Say you have a string containing the phrase

It’s the twenty third of October.

The string contains the number 23, however it’s currently written in plain English. OmNomNum will “normalize” this string, intelligently converting all numbers into actual integers or decimals like so:

It’s the 23rd of October.

Given that I just pushed the first version of OmNomNum to rubygems.org a little while ago, I thought now would be a good time to share the motivation behind creating this library and some of the things that I learned.

Some background

I recently began programming in Ruby, a language with many awesome libraries. One of the libraries available is Chronic, “… a pure Ruby natural language date parser”. This library can convert strings containing datetimes into Ruby Time objects. For example, it can take the string this tuesday 5:00 and convert it into the Time object representing Tue Aug 29 05:00:00 PDT 2006.

This excellent library can handle many formats of dates and times, and has even been ported to C#, Java, and PHP. There are many other NLP datetime libraries like parsedatetime for Python, Natty for Java, and python-natty for Python, to name a few.

Why create a library to parse numbers in strings?

The motivating reason is that Chronic is slow and uses a lot of memory. One of the major contributors of this is an inefficient algorithm to normalize numbers within strings.

We use Chronic where I work and one of our products started showing performance issues after a recent change. After researching the problem, one of my coworkers realized that Chronic was using a large amount of memory and was making up roughly 80% of the total time within the affected code. Luckily the strings we were supplying to Chronic in this particular code path all followed the same datetime format so we were able to modify the logic to rely on strftime instead. However, we use Chronic in many places throughout our codebase, so I decided to look into Chronic’s resource problems and see what could be done.

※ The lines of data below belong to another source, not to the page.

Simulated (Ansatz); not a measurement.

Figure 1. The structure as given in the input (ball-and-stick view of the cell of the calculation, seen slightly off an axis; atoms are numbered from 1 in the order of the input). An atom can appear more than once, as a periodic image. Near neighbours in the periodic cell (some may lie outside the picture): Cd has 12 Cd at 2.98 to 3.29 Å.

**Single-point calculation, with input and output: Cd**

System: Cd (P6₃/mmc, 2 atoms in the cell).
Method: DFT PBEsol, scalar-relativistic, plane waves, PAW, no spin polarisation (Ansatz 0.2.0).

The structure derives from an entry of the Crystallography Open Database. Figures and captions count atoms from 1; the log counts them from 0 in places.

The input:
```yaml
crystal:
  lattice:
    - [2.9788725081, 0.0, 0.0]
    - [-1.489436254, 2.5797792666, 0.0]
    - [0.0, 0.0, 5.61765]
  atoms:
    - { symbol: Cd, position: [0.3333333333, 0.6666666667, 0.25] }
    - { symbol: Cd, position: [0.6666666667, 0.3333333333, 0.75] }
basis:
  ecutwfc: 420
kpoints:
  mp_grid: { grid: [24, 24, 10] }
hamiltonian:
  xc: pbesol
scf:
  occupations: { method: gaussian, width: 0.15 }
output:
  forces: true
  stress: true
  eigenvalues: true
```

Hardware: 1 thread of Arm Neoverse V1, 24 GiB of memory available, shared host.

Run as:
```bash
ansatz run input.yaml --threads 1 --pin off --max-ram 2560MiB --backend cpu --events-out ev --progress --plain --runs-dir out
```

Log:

Another reason is that I’m fairly new to Ruby and I am interested in learning what’s involved in writing extensions. In addition, I wanted to try using some libraries for building a lexer and parser that are new to me as I’ll describe below. Fixing the entire problem in one take by rewriting Chronic is quite a large task for someone new to Ruby, and all of these objectives add their own complexities and time investments. To limit the scope of the project I decided to focus on the number parsing sub component within Chronic. It makes up a large amount of the problem, so solving this issue is still a big win.

Lastly, fixing some of the performance problems within Chronic would benefit all the other Rubyists who are using it. As I write this, Chronic has 2,500 stars on GitHub and 13.5M downloads from rubygems.org, putting it in the top 300 of the 125k gems currently available. So any improvements we can make to Chronic have the potential to help quite a few Rubyists.

What makes the number parsing component of Chronic inefficient?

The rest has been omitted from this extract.